Making Machine Learning Simple to use
Human Pose estimation is an important problem and has enjoyed the attention of the Computer Vision community for the past few decades. It is an important step towards understanding people in images and videos. In this post, I write about the basics of 3D Human Pose Estimation and review the literature on this topic. I've covered 2D Pose Estimation here.

## What is 3D Human Pose Estimation?

Given an image of a person, 3d pose estimation is the task of producing a 3D pose that matches the spatial position of the depicted person.

It is a significantly more difficult problem that 2D Pose estimation and there has been a lot of exciting development in the field in the past few years and in this post I will be covering the basics and the major milestones in 3D Human Pose Estimation literature.

## Why is it hard? And harder than 2D Pose Estimation?

In general, recovering 3D pose from 2D RGB images is considered more difficult than 2D pose estimation, due to the larger 3D pose space and more ambiguities. An algorithm has to be invariant to a number of factors, including background scenes, lighting, clothing shape and texture, skin color and image imperfections, among others.

Also, it is quite difficult to build an in the wild dataset. A 3D pose dataset is built using MOCAP systems which are suitable for an indoor environment. MOCAP systems require an elaborate setup with multiple sensors and bodysuits, which is impractical to use outside. So the lack of 3D in the wild Ground truth data is a major bottleneck.

## Applications

3D HPE has immediate applications in various tasks such as action understanding, surveillance, human-robot interaction, motion capture and CGI. Motion capture and CGI are very lucrative since the default method is to use expensive MOCAP setups to capture motion and movement. Imagine getting all this just from a monocular image/video.
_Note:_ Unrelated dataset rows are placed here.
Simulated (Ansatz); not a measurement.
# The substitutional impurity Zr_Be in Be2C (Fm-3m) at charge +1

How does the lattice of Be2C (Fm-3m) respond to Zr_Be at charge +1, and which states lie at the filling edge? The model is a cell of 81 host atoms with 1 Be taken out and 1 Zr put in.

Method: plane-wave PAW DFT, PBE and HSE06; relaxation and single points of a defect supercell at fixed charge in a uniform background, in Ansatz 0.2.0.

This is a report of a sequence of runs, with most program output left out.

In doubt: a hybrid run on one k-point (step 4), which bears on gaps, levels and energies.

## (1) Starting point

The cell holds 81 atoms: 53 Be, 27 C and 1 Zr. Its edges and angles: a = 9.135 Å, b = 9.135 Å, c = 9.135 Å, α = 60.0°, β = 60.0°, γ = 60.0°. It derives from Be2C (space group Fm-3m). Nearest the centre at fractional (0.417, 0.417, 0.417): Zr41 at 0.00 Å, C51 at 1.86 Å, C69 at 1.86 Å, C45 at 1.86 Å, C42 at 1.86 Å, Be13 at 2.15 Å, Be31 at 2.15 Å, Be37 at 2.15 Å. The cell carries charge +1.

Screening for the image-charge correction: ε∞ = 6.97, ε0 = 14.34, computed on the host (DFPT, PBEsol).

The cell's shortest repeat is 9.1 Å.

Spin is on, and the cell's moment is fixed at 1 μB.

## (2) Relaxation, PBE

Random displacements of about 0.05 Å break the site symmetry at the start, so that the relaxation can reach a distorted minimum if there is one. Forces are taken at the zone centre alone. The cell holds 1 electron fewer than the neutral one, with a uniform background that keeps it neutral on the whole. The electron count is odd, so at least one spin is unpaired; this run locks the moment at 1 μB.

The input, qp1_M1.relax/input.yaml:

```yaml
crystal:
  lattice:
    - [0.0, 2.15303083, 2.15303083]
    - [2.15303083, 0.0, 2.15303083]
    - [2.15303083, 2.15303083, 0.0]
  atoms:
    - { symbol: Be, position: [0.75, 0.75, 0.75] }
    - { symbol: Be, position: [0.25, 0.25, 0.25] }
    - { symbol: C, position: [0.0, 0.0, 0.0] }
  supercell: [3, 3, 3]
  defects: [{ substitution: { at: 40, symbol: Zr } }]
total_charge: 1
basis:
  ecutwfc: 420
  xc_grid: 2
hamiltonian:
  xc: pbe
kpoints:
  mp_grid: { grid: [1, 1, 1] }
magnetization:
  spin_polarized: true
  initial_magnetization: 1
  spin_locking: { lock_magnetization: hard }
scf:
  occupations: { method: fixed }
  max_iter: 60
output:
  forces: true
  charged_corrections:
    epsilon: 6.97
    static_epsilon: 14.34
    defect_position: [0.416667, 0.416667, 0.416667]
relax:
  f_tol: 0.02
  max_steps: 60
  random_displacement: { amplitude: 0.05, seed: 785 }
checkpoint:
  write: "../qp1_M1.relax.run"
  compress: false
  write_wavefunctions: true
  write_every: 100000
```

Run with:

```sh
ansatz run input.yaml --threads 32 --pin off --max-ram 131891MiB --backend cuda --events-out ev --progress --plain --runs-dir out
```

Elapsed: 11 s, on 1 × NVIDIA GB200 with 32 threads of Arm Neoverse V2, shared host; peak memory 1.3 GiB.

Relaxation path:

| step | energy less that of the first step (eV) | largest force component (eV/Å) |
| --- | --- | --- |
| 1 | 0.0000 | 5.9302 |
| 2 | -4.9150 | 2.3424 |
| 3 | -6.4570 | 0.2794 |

## Different approaches to 3D Human Pose Estimation

Human pose estimation approaches can be classified into two types  - model-based generative methods and discriminative methods.

• The pictorial structure model (PSM) is one of the most popular generative models for 2D human pose estimation. The conventional PSM treats the human body as an articulated structure. The model usually consists of two terms, which model the appearance of each body part and the spatial relationship between adjacent parts. Since the length of a limb in 2D can vary, a mixture of models was proposed for modeling each body part. The spatial relationships between articulated parts are simpler for 3D pose, since the limb length in 3D is a constant for one specific subject. Burenius et al. propose to apply PSM to 3D pose estimation by discretizing the space. However, the pose space grows cubicly with the resolution of the discretization, which makes it complex.
• Discriminative methods view pose estimation as a regression problem. After extracting features from the image, a mapping is learned from the feature space to the pose space. Because of the articulated structure of the human skeleton, the joint locations are highly correlated. To consider the dependencies between output variables, Ionescu et al. proposes to use a structured SVM to learn the mapping from segmentation features to joint locations.
• Deep Learning approaches - Instead of dealing with the structural dependencies manually, a more direct way is to “embed” the structure into the mapping function and learn a representation that disentangles the dependencies between output variables. In this case models need to discover the patterns of human pose from data, which usually requires a large dataset for learning.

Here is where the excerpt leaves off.